AUROR: Defending Against Poisoning Attacks in Collaborative Deep Learning Systems

Annual Computer Security Applications Conference (ACSAC) |

Deep learning in a collaborative setting is emerging as a cornerstone
of many upcoming applications, wherein untrusted users collaborate
to generate more accurate models. From the security perspective,
this opens collaborative deep learning to poisoning attacks,
wherein adversarial users deliberately alter their inputs to
mis-train the model. These attacks are known for machine learning
systems in general, but their impact on new deep learning systems
is not well-established.
We investigate the setting of indirect collaborative deep learning
— a form of practical deep learning wherein users submit masked
features rather than direct data. Indirect collaborative deep learning
is preferred over direct, because it distributes the cost of computation
and can be made privacy-preserving. In this paper, we
study the susceptibility of collaborative deep learning systems to
adversarial poisoning attacks. Specifically, we obtain the following
empirical results on 2 popular datasets for handwritten images
(MNIST) and traffic signs (GTSRB) used in auto-driving cars. For
collaborative deep learning systems, we demonstrate that the attacks
have 99% success rate for misclassifying specific target data
while poisoning only 10% of the entire training dataset.

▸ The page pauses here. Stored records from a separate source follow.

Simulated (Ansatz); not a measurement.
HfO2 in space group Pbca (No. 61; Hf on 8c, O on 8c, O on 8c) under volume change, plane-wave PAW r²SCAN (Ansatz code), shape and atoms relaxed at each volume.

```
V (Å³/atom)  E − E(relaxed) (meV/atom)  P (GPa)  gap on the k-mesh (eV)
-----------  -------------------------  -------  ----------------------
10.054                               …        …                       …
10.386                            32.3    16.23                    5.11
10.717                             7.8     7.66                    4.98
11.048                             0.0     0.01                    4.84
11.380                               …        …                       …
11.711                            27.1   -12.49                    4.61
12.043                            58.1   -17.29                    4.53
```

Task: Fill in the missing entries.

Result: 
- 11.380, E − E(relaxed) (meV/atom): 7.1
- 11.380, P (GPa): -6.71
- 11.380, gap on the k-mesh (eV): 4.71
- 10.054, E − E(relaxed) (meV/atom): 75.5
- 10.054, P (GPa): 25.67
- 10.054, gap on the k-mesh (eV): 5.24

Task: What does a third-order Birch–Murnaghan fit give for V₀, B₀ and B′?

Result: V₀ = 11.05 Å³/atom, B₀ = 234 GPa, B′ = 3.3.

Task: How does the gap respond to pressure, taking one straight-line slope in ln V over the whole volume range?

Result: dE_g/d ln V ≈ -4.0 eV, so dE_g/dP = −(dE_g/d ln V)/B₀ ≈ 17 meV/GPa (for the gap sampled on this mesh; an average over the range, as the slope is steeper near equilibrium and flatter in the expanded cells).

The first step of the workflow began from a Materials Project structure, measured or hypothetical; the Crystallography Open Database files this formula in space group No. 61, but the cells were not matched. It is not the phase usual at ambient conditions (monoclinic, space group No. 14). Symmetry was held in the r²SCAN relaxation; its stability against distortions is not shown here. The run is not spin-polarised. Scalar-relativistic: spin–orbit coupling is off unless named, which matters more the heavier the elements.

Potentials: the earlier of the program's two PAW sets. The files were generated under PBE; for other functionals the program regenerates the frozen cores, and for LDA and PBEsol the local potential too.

As a defense, we propose AUROR, a system that detects malicious
users and generates an accurate model. The accuracy under
the deployed defense on practical datasets is nearly unchanged
when operating in the absence of attacks. The accuracy of a model
trained using AUROR drops by only 3% even when 30% of all the
users are adversarial. AUROR provides a strong guarantee against
evasion; if the attacker tries to evade, its attack effectiveness is
bounded.